[Intel-gfx] [PATCH] drm/i915/userptr: Probe existence of backing struct pages upon creation

Tvrtko Ursulin tvrtko.ursulin at linux.intel.com
Mon Jul 26 16:10:43 UTC 2021


On 26/07/2021 16:14, Jason Ekstrand wrote:
> On Mon, Jul 26, 2021 at 3:31 AM Maarten Lankhorst
> <maarten.lankhorst at linux.intel.com> wrote:
>>
>> Op 23-07-2021 om 13:34 schreef Matthew Auld:
>>> From: Chris Wilson <chris at chris-wilson.co.uk>
>>>
>>> Jason Ekstrand requested a more efficient method than userptr+set-domain
>>> to determine if the userptr object was backed by a complete set of pages
>>> upon creation. To be more efficient than simply populating the userptr
>>> using get_user_pages() (as done by the call to set-domain or execbuf),
>>> we can walk the tree of vm_area_struct and check for gaps or vma not
>>> backed by struct page (VM_PFNMAP). The question is how to handle
>>> VM_MIXEDMAP which may be either struct page or pfn backed...
>>>
>>> With discrete we are going to drop support for set_domain(), so offering
>>> a way to probe the pages, without having to resort to dummy batches has
>>> been requested.
>>>
>>> v2:
>>> - add new query param for the PROBE flag, so userspace can easily
>>>    check if the kernel supports it(Jason).

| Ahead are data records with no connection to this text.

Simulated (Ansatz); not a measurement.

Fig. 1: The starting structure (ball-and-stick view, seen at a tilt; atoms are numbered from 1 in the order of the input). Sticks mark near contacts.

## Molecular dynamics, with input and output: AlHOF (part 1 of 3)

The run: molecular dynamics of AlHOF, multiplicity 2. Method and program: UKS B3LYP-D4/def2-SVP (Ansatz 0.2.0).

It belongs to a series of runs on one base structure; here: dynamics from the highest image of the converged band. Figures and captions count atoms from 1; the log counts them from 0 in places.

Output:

>>> - use mmap_read_{lock, unlock}.
>>> - add some kernel-doc.
>>> v3:
>>> - In the docs also mention that PROBE doesn't guarantee that the pages
>>>    will remain valid by the time they are actually used(Tvrtko).
>>> - Add a small comment for the hole finding logic(Jason).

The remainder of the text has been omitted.